Strong quarter and improving outlook
US BFSI recovery on track
Mphasis (MPHL)’s 3QFY25 revenue was 0.1% QoQ in Constant Currency (CC), in-line with our estimate of 0.2% QoQ CC. Direct business grew 0.2%/5.1% QoQ/YoY in CC, aided by Insurance and TMT. TCV was up 70% QoQ to USD351m. EBIT margin stood at 15.3%, in-line with our estimate of 15.2%. PAT came in at INR4.2b (up 1.1%/14.5% QoQ/YoY) vs. our estimates of INR4.3b. For 9MFY25, net revenue/EBIT/PAT grew 6.6%/6.7%/8.1% compared to 9MFY24. We expect revenue/EBIT/PAT to grow 8.9%/15.9%/17.6% on 4QFY25 YoY. MPHL targets a sustainable operating (EBIT) margin within the stated band of 14.6%-16%. We reiterate our Neutral rating on the stock.
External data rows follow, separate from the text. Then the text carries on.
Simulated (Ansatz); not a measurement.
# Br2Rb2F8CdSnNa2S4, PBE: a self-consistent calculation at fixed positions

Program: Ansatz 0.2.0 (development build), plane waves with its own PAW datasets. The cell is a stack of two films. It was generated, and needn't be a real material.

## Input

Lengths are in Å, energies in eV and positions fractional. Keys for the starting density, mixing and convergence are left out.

Our view: Strong TCV win in 3Q; Revenue conversion to pace up
* Broad-based QoQ growth in key verticals: BFS grew 1.6% sequentially, driven by wallet share gains and strong execution in new account wins. TMT grew 2.9% QoQ, backed by deal conversions and proactive client engagement. The insurance vertical also saw robust 4.4% sequential growth, reflecting successful client mining and deal momentum.
* Strong TCV closures a key positive: MPHL reported USD351m in TCV closures in Q3 FY25, the highest in six quarters, with five large deals during the quarter. This was the most encouraging takeaway. We have remained on the sidelines for MPHL, as we believed a recovery in US mortgage applications was unlikely in the near term, and weak direct deal wins were a key sour point. We will turn constructive on the stock with sustained deal momentum and clarity on the logistics vertical.
* Weakness in logistics to be monitored: The logistics and transportation vertical faced notable headwinds due to macroeconomic pressures and client-specific issues. We await further clarity on the vertical despite management's indication that the challenges here are manageable.
* Stable margins despite seasonality: The EBIT margin remained steady at 15.3%, within the targeted range of 14.6%–16%. Operating profit grew 9.7% YoY, highlighting operational discipline amid investments in AI platforms, GTM capabilities, and large deal transitions.
* Good FY25E exit bodes well for FY26E: Management expects Q4FY25 to be the best sequential growth quarter in the last three years, driven by improving TCV-to-revenue conversion, increased pipeline visibility, and broad-based deal activity. We expect 4Q revenues to grow 3.5% QoQ in CC terms; this sets up a good exit for FY25, and we believe if H1FY26 momentum sustains, MPHL could post a double-digit growth in FY26E.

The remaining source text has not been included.